What goes into a Lange timepiece? Ingenuity, Patience, craftsmanship, precision, expertise… and a dedication to perfection. While dusting off DVDs (what on earth are these?!) of archived Revolution issues, we chanced upon these photographs taken by then Revolution photographer Josh Hu that we feel convey these very values, without words. They were taken during a team visit to the Lange manufactury in Glashütte, Germany, sometime in 2008. Much has changed since, we’re told; but not the essential, intangible values that lie beneath these images.

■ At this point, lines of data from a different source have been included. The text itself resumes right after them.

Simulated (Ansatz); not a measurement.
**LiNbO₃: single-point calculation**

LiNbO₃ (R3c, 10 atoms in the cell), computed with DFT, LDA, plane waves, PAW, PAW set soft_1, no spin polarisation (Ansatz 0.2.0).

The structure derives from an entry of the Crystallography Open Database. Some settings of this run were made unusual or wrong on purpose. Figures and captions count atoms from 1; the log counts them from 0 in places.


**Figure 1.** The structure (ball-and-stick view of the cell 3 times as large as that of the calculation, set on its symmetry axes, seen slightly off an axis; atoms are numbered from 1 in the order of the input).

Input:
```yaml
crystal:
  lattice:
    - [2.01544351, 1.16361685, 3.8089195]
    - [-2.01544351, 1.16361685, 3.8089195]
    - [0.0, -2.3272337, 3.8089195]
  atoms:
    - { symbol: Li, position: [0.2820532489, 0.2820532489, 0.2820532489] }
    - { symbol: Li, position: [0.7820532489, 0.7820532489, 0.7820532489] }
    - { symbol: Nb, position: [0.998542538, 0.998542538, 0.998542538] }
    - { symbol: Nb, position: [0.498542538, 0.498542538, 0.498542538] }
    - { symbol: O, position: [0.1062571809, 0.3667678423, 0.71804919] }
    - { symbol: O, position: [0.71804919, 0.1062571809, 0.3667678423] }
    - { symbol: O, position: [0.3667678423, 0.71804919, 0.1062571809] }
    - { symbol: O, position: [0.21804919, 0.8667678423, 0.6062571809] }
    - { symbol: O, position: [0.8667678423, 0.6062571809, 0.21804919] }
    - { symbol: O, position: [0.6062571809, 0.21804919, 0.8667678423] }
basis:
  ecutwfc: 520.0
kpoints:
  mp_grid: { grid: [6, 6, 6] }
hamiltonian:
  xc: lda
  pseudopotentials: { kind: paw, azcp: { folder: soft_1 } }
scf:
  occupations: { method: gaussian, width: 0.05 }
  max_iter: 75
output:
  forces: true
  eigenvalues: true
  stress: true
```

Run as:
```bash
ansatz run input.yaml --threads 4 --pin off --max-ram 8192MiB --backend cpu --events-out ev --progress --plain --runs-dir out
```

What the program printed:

Decoration & Initial Assembly
Embellishment of movement parts are done by hand. Edges are chamfered; some plates, levers and wheels are grained; and some polished to a mirror shine. Small balance cocks are engraved by hand by master engravers. Then comes the initial assembly of the movement, to make sure that the mechanisms work, and minute adjustments made to perfect its screw balance.
Finishing & Reassembly
After calibration of the parts, the movement is taken apart again to remove any dust or debris that may have been accidentally introduced during the adjustment stage. All the parts that were not decorated prior to the first assembly are now given their finishing touches – surfaces are engraved, stippled, guillochéd, or black-polished. Such pride is taken in the finishing of these masterpieces that even the parts which won’t be visible after the movement has been completely assembled, are also decorated.
Completion & Testing
The finished parts of the movement are reassembled, and the rest of the watch – unit discs, pushers, dials and hands – are added. Over several weeks, the completed watch is then mounted in an orbital watch winder, which simulates wearing conditions. Each day, the watch is checked to ensure that all its mechanisms are functioning, and its rate accuracy measured. Fine adjustments are made such that the maximum rate deviation is between -3 to +7 seconds a day.